One of the recurring themes of the book is the importance of education. In telling my friends about it, I tried to remember a mind-boggling statistic from a 1995 survey it had cited. The number of words that children hear correlates to their families' socioeconomic status. By the age of 4, the average child of working professionals will have heard ... how many more words than the average child who is on welfare? I couldn't recall. Thirty thousand? Three hundred thousand?
I looked back at the book and gasped: 30 million. Thirty million words.
WuDunn and Kristof suggest, then, that one of the most impactful investments any of us can make is in early childhood education before children fall behind the eight ball and subsequent problems become intractable. For $20, they report, Reach Out and Read "can take on a new child and introduce him or her to the joys of reading."
It is well worth reading this book for its inspiring (and sometimes devastating) stories, shrewd advice on making efficient donations, and practical list of organizations to which one can contribute. I would like to highlight one Catholic organization on its list: Catholic Relief Services.
CRS is celebrating the 40th anniversary of its famous Rice Bowl program, small cardboard boxes many of us have seen given away in our parishes. The idea is to save up our change during Lent, as well as more significant amounts of money that come our way, and to bring it to a local parish during Holy Week. Seventy-five percent of the proceeds go to CRS's efforts overseas; 25 percent is used to help the poor in one's local diocese.
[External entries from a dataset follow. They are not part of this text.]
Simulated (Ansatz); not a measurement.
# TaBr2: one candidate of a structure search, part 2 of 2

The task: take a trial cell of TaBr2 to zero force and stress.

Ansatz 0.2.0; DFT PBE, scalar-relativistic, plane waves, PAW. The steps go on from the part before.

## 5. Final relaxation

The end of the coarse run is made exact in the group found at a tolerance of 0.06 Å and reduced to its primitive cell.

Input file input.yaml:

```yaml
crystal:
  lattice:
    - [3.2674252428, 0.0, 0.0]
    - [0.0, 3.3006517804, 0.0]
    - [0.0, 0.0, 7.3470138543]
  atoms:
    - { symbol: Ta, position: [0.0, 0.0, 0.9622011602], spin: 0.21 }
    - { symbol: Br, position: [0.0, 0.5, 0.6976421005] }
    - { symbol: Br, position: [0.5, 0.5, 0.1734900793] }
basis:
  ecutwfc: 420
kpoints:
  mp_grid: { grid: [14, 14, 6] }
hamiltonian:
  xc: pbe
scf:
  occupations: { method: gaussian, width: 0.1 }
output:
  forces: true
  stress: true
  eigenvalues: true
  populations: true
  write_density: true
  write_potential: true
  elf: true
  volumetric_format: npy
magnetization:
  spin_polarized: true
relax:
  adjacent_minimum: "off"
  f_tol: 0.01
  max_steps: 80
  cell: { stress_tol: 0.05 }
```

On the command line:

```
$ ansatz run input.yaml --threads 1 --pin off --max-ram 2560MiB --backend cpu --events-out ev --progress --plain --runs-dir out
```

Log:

Rice Bowl's website is handsomely done. Its weekly Lenten guide includes text and video stories of people who have benefited from charitable giving to CRS: a soy bean farmer and grandmother named Gertruda in Tanzania, a 5-year-old Syrian refugee in Lebanon named Tanious, the struggling Ramirez family in rural Nicaragua.
It also offers a number of meatless recipes from around the world. The website suggests putting the $3 you save by not buying meat into your Rice Bowl for eventual donation.
Of course, you can also give directly online.
Helping such an organization provide vulnerable communities with clean drinking water, health exams and treatment for children, and seeds and training for farmers could be one way for us to help overcome global indifference during Lent this year.